There's nothing new or unnamed under the sun.
Genre is a grouping together of similar things: horror films, cowboy films, horror-cowboy films, and so on. And within an era or movement, a single idea might be expressed through image, cinema, literature and music - making it accessible in several different ways.
Genre is great for religion-building:
- Step one - identify a mood, feeling, lesson, value, or experience you wish to reverence through your craft.
- Step two - find an artwork evoking it.
- Step three - find out what this movement is called, and who else was creating things like it
(Like most people with ADHD, I am so easily tired that learning to automate processes is essential. See what we've done: from a single book, a genre name. From a genre name, a list of 40 books which I can then seek out one by one).
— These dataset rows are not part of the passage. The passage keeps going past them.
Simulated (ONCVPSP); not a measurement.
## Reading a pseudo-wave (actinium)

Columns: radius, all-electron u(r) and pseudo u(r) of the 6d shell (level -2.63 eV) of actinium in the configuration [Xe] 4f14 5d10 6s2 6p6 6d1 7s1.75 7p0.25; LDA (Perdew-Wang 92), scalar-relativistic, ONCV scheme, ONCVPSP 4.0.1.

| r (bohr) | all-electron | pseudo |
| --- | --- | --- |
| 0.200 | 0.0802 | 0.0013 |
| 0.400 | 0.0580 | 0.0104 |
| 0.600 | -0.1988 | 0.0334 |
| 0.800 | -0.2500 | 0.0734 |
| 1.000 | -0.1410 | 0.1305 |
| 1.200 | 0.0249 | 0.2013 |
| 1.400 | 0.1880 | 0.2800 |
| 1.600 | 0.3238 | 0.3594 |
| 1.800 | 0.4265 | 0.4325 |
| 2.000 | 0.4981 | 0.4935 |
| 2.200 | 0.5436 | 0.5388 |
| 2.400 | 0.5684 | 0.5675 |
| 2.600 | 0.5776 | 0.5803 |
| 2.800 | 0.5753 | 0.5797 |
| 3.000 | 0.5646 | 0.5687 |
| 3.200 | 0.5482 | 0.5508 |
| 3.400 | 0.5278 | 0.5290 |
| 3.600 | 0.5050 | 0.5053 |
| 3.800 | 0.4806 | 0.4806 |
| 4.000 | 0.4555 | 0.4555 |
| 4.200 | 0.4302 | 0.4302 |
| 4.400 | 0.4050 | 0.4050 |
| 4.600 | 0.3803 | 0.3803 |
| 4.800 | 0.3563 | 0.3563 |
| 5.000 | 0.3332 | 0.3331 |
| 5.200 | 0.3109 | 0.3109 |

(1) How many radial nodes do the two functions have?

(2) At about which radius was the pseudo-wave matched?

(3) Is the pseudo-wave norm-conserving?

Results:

Any genre big enough will already have masterlists of recommended content; and often, articles or essays by master thinkers and researchers delving into the details, writing about your religion with a power and complexity to which you can only aspire.
Now, what I've discovered about genre is it basically only says one thing. In other words, you only really need to see one Folk Horror film to grok the principles of Fencraft which the genre evokes. But! Paganisms are experiential, not intellectual; a list of 40 folk horror films allows me to be consistently immersed in new content evoking these states. And yes, occasionally, I'll have a new idea, or a new set of phrases, to show for it.
The Reading List is a form of meditation, so a genre is a way to continually return to an idea expressed in different hands, from different angles - it's an exploration.
Genre is also a way to make religion-building a collective endeavour. Art evokes moods and responses. What one person sees in an artwork might be very different from another: and so from the outset our "sacred texts" invite conversation and different responses. Similarly, genres are huge - if I send my flock out to seek folk horror, then I no longer have control over the liturgy and canon. Anyone can watch, and contribute a recommendation, for something obscure or significant they have found. It's a way to set a unified direction for a group which is still flexible and collaborative.